Every day, every week, every month, music is taken down from people that has shared it illegally. Music that does not belong to them. Shared with just a push of some keyboard-buttons.
YouTube is a really great tool to reach listeners, and our label also publishes all our releases to YouTube. Either on our own channel or uploaded by our aggregator. Last one is known by having the band name with ‘topic’ behind it.
This gives the listeners the option to listen to our music for free. Sometimes one must endure a bit for commersials before or during the video, but this is how the artists and the labels make some of their money. It’s sometimes one of their major source of income.
How would you feel?
How would you feel if you made something and sold 1000 pcs of it, then went over to someone else just to see they’ve sold 5000 pcs of that product? How would you feel knowing they made more money out of your product, without spending a single dime making it? A product you spent a lot of time, money and effort to produce, and now someone else is cashing in on it, without having spent on dime on it. Without asking you if it’s ok. Without giving you any of the profit. Would you be ok with that?
This is called infingement of copyrights. It is selling something that you do not have the rights to sell. It is theft of someone elses property.
This is all too comon, done in broad daylight, and it’s done in large quantities. And least, but not last: it is done under the assumption that they are promoting the artist and the music, by leaving a link to the artist in the field or comments, recommending you to check them out. Or something like that. But in reality, they are not. They are making money of the artists hard worked product. They are making money of the labels promotion. Promotion labels like us use a lot of money to do.
How are they making money, you ask?
Well, we’ll have to go into YouTubes and google search’s algorithms to find that out. When we promote one of our albums, wether it’s released or upcoming, the receiver of that promotion often starts to google the band or album. And YouTube will pop up early on the search, based on subscibers and views. And with a large quantity of illegally uploaded albums in their channel, comes a large quantity of views and often subscribers.
A label like ours won’t stand a chance against a YouTube-channel that ‘promotes’ 50-500 albums. We are not yet that big, so we would be way down on that list of google search-results, ‘thus promoting our music, but on someone elses YouTube-channel, giving them the results, views and finally… the reward.

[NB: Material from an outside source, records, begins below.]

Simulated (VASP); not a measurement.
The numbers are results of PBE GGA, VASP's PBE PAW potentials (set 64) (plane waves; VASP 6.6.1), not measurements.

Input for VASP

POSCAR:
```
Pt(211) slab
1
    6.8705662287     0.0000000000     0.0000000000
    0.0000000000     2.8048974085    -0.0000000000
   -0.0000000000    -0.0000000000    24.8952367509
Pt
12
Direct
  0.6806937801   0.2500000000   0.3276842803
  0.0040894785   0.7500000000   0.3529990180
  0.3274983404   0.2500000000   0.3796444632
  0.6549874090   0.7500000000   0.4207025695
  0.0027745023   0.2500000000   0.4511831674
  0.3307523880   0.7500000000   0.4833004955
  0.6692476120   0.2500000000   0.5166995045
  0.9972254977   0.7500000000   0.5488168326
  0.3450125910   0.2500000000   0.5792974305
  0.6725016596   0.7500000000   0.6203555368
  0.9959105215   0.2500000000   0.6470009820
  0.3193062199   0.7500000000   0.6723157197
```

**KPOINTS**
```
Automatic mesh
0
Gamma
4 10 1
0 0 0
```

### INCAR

But why does YouTube allow this?
The system, time and money it would take to check all this work before it’s uploaded, with thousands of videos being uploaded to YouTube every day, YouTube wouldn’t have been what they are if they did this. It wouldn’t have been a great way for listeners to listen to the music for free, or for the artists and labels to reach out to listeners without listeners having to pay for a subscription each month. Not everyone can afford that. But YouTube have a good way of trying to fix this when the rightfull owner discovers the deed of someone illegally sharing their property.
And it’s really not that hard to discover. Not hard at all.
There are monitoring-systems that can be used to catch everything that is published on the internet. Some are free, like google alerts, and some costs a little. They all have the same effect; sending you a warning or message that someone’s mentioned you on the world wide web. And also provides you with a link to where you are mentioned, based on the words you would like it to monitor for you. Like YouTube for example. so, easy-peasy.
Once we get a notice like this, we of course checks it out. If it is a review, or something like that, we love to share it. But when it is our property being illagelly shared or sold by others, we react. We send a take-down request, along with legal documents that states that this is our property that someone else is selling, and that they do not have the rights to do so.
This also goes for YouTube. They have a form we fill out, to take it down. Once the form is filled out, there’s a box we can check, that asks YouTube to keep an open eye for similar uploads in the future. To monitor if someone else is trying to upload it. How well this works, we don’t know, but we do think it works rather ok, because we see less and less take-downs of music that we’ve allready taken down.
“So why has someone else uploaded your music, and why can’t I do it?”
Well, that question requires us to look at three things;
1. Has the music been published by another label or are we the first to publish it?
2. Is that channel owned by the band or one of it’s artists? Or even previous label?
3. Did they perhaps ask and get permission from us?
We do not only publish new music, but sometimes re-publish music that has been released before. And if a YouTube-‘promotuer’ has published the music before the artists signed with us, we must assume they have ask and gotten the rights to do so. Either from the previous label, or the artists themselves. Then we do not go thru the hassle of trying to take it down. Not even sure YouTube would allow us to do it, because the music was published before the agreement between our label and the artist was signed.
There DO exists some honest people, that sends us a request if it is ok for them to upload our music, before they do it. And those people are much appriciated. We try do meet them as best as we can. But when it comes to people that just uploads our music, without asking… They do not get the same treatment.
We usually give them the standard time to take the illegally shared property down. 7 days on YouTube, 21 days elsewhere. But there has been times that some channels have learned the hard way that uploading illegally gets your channel shut down immediatly. We do not of course wish to do this, so we always use 7 days on YouTube.
Don’t be a thief!
It is, like we said, very easy to find, download and share other artists music on YouTube. But it is not legal, unless you have gotten permission from the one holding the rights. That is usually the artist or the label. Sharing music you don’t have the rights for, IS stealing. No mather if you’re making money of it or not. Sharing, but not profiting also means that the artists are not profiting from their own work.
So think about that the next time you wish to “promote” others music. Or do it the right way: Create a playlist based on the allready uploaded music from the artists or labels own channel. You might still get the subscribes, but at least the owners of the music will get what is rightfully theirs.